This weekend, as the respirator plug is pulled on Marshall Field’s once and for all, Federated will finally get to see how well their big advertising push to lure old Field’s customers to the new “Macy’s on State Street” has worked. My guess is not very. One look at the campaign’s commercials and printed ads easily shows why: where’s Chicago?
Seeking to quell the citywide consternation it caused last year by announcing the impending death of the Field’s nameplate, Federated embarked on the current marketing push as a way to win over public opinion. But if they truly want public opinion in their favor, their ads should have local flavor–and they don’t. Federated’s new ads are peppered with generic phrases like “Welcome to your new Macy’s” and “It’s a celebration across the nation”, and iconic images drawn from across the country. Sure, some ads feature the silhouette of the Sears Tower. But why on earth is it standing between the Empire State Building and the St. Louis Arch?
If there’s one best practice in public relations it’s that you should speak directly to your target audience. By casting a nationwide net with this most generic of generic ad campaigns, how on earth can Federated expect the effort will garner much loyalty from former Field’s fans? Where are the phrases like “We love Chicago”? “We’re proud to be on State Street?” Where are the fliers with panoramic shots of–exclusively–the Chicago skyline? Frankly, where is there evidence that this ad campaign was created with any local sense at all? Target Corp.’s ads were full of local flavor when they bought Field’s in the 1990s. Where is the same respect from the Federated camp?
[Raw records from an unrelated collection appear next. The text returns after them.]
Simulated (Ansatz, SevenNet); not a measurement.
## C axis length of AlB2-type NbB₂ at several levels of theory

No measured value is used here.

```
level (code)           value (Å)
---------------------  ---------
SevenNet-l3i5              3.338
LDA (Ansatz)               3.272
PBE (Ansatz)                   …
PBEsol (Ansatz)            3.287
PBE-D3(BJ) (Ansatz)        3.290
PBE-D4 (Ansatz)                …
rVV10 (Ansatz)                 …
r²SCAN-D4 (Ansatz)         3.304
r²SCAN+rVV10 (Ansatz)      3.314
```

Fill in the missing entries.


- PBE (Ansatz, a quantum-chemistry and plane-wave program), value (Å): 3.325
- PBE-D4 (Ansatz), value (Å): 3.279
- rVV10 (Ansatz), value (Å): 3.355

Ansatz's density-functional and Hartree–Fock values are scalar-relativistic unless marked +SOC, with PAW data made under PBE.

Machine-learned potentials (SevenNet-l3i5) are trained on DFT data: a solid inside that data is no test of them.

Don’t get me wrong, my criticism doesn’t stem from sour grapes over a name change. I hate to see the Marshall Field’s nameplate go, but I’ve said before that without Federated Field’s wouldn’t have stood a chance. However, if you want my business in my town, it’s best to show that you know and respect my town.
I get part of the point of the national ads: I may travel across the country from time to time, and it’s always nice to see familiar retail faces in far-flung places. But if Federated really wants Chicagoan dollars, they need to locally can this milktoast ad campaign. Give it up Federated, time to tell me what you can do for me…in Chicago.